Vegan Meal Plan Prep Guide | Sauces & Base Ingredients
This is a guide for vegan meal prep you can do for 1 person for a week (Mon-Fri). This may be enough for lunch and dinner, though that certainly depends on the person, and how much you need to eat. Below this section you'll find the combinations that I created. Feel free to swap out any of these ingredients for others that you like. For example, you could use kale instead of spinach, or romaine instead of arugula, etc... I purchased my non-perishable ingredients from Thrive Market. [url href="https://go.thrv.me/aff_c?offer_id=88&aff_id=6289" target="_blank"]Click here to get 20% off your first 3 orders.[/url]
Prep Time45 minutesmins
Cook Time45 minutesmins
Total Time1 hourhr30 minutesmins
Course: Main Course
Servings: 1
Author: Jenné
Ingredients
Roasted Veggies
4medium sweet potatoescubed 1⁄2-inch thick (peeling is optional)
1medium sweet potatowhole
2-3tablespoonsgrapeseed or coconut oil
Steamed Veggies
5beetspeeled & cubed
5bunches baby bok choy or 2 bunches large bok choychopped (white part too)
1cupuncooked quinoa
1 1/2packs of vermicelli rice noodles
Raw Veggies
2 5-ozbags of spinach
1-2 5-ozbags arugula
Sweet Potato Falafel
1medium sweet potatothe one you just roasted, skin removed
1-15ozcan unsalted chickpeasrinsed
1/4tspcayenne pepperoptional
1/2cupfresh parsley or cilantrochopped
1clovegarlicminced
1tbspground cumin
2tspground coriander
1tspsea salt
1/2tspblack pepper
Tofu Marinade
1/4cupsoy sauce
1/4cuprice vinegar
2tablespoonsmaple syrup or agave
1package extra-firm tofu
Tangy Almond Sauce
1/4cupalmond butter or peanut butter
2/3cupwater
4tbspsoy sauce
1tbsplime juice + more to taste
1tbspminced ginger
1tbspminced garlic
1tbspmaple syrup
Miso Ginger Broth
3cupswater
2chopped shallots
3tbspminced ginger
1chopped jalepeñoseeds removed
1/4cupsweet or mellow miso paste
1tbspsoy sauce + more to taste
Simple Tahini Sauce
1/2cuptahini
4tbsplemon juice
1/2tspsea salt
3/4cupwatermore to thin if necessary
Instructions
Roasted Veggies
To roast the sweet potatoes preheat oven to 400°, and line a baking sheet (or 2) with parchment paper.

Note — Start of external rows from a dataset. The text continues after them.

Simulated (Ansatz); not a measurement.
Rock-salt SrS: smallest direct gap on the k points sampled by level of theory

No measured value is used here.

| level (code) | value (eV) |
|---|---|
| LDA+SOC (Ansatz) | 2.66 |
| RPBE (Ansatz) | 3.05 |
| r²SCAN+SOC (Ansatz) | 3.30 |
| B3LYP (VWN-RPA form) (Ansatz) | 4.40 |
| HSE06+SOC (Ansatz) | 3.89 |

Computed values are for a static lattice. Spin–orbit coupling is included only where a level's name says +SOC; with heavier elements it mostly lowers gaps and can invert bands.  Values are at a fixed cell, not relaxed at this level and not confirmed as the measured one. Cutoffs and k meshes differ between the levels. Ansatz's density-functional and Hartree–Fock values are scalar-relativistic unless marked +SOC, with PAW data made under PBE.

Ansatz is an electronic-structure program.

Toss the cubed sweet potatoes with 1-2 tbsp of oil and spread them evenly on the baking sheet.
Roast for 40-45 minutes until tender.
For the baked whole sweet potato, Poke a few holes in the potato, and coat with a thin layer of oil. Bake for 45 minutes (along with the roasting potatoes), or until tender. It could take up to 60 minutes.
Steamed Veggies
Prepare a steam basket, and steam beets for 20 minutes.
Once the beets are tender, remove them from the steam basket, and replace with the bok choy. Steam for 5 minutes, then remove it from the heat.
While the veggies steam, cook your quinoa and noodles.
Toast the quinoa in a dry pot for 3 minutes, or until you can smell it toasting, then add 1 1/2 cups of water and a pinch of salt. Cook for 15 minutes with the lid ajar. Remove from the heat, and cover completely. Allow it to sit and steam for at least 8 minutes before removing the lid. This makes the perfect quinoa.
Cook the vermicelli noodles according to the package: usually boil for 4 minutes, then drain and rinse under cold water to stop cooking.
Raw Veggies
Take this time to wash your raw veggies, if necessary. If you are washing them, keep them fresh for the week by drying them completely in a salad spinner, then storing them in a bag or container with 2 sheets of paper towel to absorb excess moisture.
If you prefer cooked spinach, do that now. I recommend sautéing it in water (just about 3-4 tablespoons) and adding 1/2 teaspoon garlic powder and a pinch of salt.
Sweet Potato Falafel (makes 12 falafel)
Place all of the falafel ingredients into a food processor, and pulse until the ingredients are combined.
Be very careful not to over blend or puree. The ingredients should hold together, but maintain their texture. Use a cookie scoop (about 2 tbsp) to scoop falafel balls or patties, and place directly onto the baking sheet.
Bake for 35 minutes at 375°. They should be crispy on the outside and softer on the inside.
Marinated Tofu
Place the marinade ingredients in a medium sized jar with a lid or in a small mixing bowl.
Shake or stir until the sauce ingredient are combined.
Place the tofu cubes in a container or ziplock bag. Pour the marinade over, and make sure it is all coated.
Set aside to marinade for at least an hour.
Sauté the marinated tofu with 1 tsp oil until browned.
Tangy Almond Sauce
Place all of the ingredients into a sauce pot, and warm on medium heat.
Whisk vigorously until the sauce is smooth, and begins to simmer.
Reduce the heat to low, cover, and cook for 15 minutes.
Season to taste with more lime juice, then store in a heat safe jar.
Miso Ginger Broth
Place the ingredients (excluding the miso) into a sauce pot, and bring to a boil. Reduce to low heat, cover, and cook for 15 minutes.
Remove from heat, and stir in the miso to dissolve.
Taste, and season with more soy sauce if necessary. Strain 3/4 of the solids through a mesh strainer, then store in a heat safe jar.
Simple Tahini Sauce
Place the tahini sauce ingredients in a medium sized jar with a lid or in a small mixing bowl.
If using a jar, shake the ingredients until they are creamy. If you’d like it thinner, add more water––just 1 tbsp at a time.
If using a mixing bowl, combine the ingredients until creamy using a whisk or fork.
NOTE: Using a jar with a lid to shake the sauces is easier, and you can store them in that jar.